It have been found to be a logic problem, and the MWE is due to wrong measurement. Some multi-threaded issue may exist, but that’s completely another story and should be discussed in another thread.
A MWE:
julia> a = zeros(5);
julia> function _check_ccall(a)
ccall(
(:sum, "libexample"), Cdouble,
(
Ptr{Cdouble},
),
a
)
end
_check_ccall (generic function with 1 method)
julia> @code_warntype _check_ccall(a)
MethodInstance for _check_ccall(::Vector{Float64})
from _check_ccall(a) @ Main REPL[2]:1
Arguments
#self#::Core.Const(_check_ccall)
a::Vector{Float64}
Body::Float64
1 ─ %1 = Core.apply_type(Main.Ptr, Main.Cdouble)::Core.Const(Ptr{Float64})
│ %2 = Base.cconvert(%1, a)::Vector{Float64}
│ %3 = Core.apply_type(Main.Ptr, Main.Cdouble)::Core.Const(Ptr{Float64})
│ %4 = Base.unsafe_convert(%3, %2)::Ptr{Float64}
│ %5 = $(Expr(:foreigncall, :(Core.tuple(:sum, "libexample")), Float64, svec(Ptr{Float64}), 0, :(:ccall), :(%4), :(%2)))::Float64
└── return %5
We notice the unsafe_convert
call, and let’s examine its cost:
julia> using BenchmarkTools
julia> @btime Base.unsafe_convert(Core.apply_type(Ptr, Cdouble), a)
107.665 ns (1 allocation: 16 bytes)
Ptr{Float64} @0x00007f7de9ae8160
On the contrary, the Base.cconvert
call only costs a few nanoseconds and can be ignored.

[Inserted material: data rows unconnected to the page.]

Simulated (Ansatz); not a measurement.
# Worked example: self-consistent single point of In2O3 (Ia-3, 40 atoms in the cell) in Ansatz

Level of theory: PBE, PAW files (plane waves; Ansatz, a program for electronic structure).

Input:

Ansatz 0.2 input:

In my actual user case, I need to perform a ccall about 40 million times. My code costs about 130s, while the correponding python code costs about 110s. The difference is about 500 ns per ccall, and considering my ccall has 6 unsafe_convert
s, such difference can be well explained.
The problem is, how can I get rid of such overheads? The arrays I use will not change, so at first I thought I can manually perform the convert by myself. However, this has no effect:
julia> function _check_ccall2(a)
b = Base.unsafe_convert(Core.apply_type(Ptr, Cdouble), a)
ccall(
(:sum, "libexample"), Cdouble,
(
Ptr{Cdouble},
),
b
)
end
_check_ccall2 (generic function with 1 method)
julia> @code_warntype _check_ccall2(a)
MethodInstance for _check_ccall2(::Vector{Float64})
from _check_ccall2(a) @ Main REPL[13]:1
Arguments
#self#::Core.Const(_check_ccall2)
a::Vector{Float64}
Locals
b::Ptr{Float64}
Body::Float64
1 ─ %1 = Base.unsafe_convert::Core.Const(Base.unsafe_convert)
│ %2 = Core.apply_type::Core.Const(Core.apply_type)
│ %3 = Main.Ptr::Core.Const(Ptr)
│ %4 = (%2)(%3, Main.Cdouble)::Core.Const(Ptr{Float64})
│ (b = (%1)(%4, a))
│ %6 = Core.apply_type(Main.Ptr, Main.Cdouble)::Core.Const(Ptr{Float64})
│ %7 = Base.cconvert(%6, b)::Ptr{Float64}
│ %8 = Core.apply_type(Main.Ptr, Main.Cdouble)::Core.Const(Ptr{Float64})
│ %9 = Base.unsafe_convert(%8, %7)::Ptr{Float64}
│ %10 = $(Expr(:foreigncall, :(Core.tuple(:sum, "libexample")), Float64, svec(Ptr{Float64}), 0, :(:ccall), :(%9), :(%7)))::Float64
└── return %10
Is there any way to get rid of such overheads? Without so it seems impossible to become as efficient as the python code, since these ccalls, cost only a few milleseconds each but are called so many times in the program, contributes to about 80% of the total time used.
A quick and dirty way may be to write a C script on my own to wrap the for-loop that calls these ccalls. Then, in my Julia code, I only need to ccall my wrapper function a few times. However, from my point of view, such solution is far from satisfactory. If I have to write C code after all, why bother using Julia?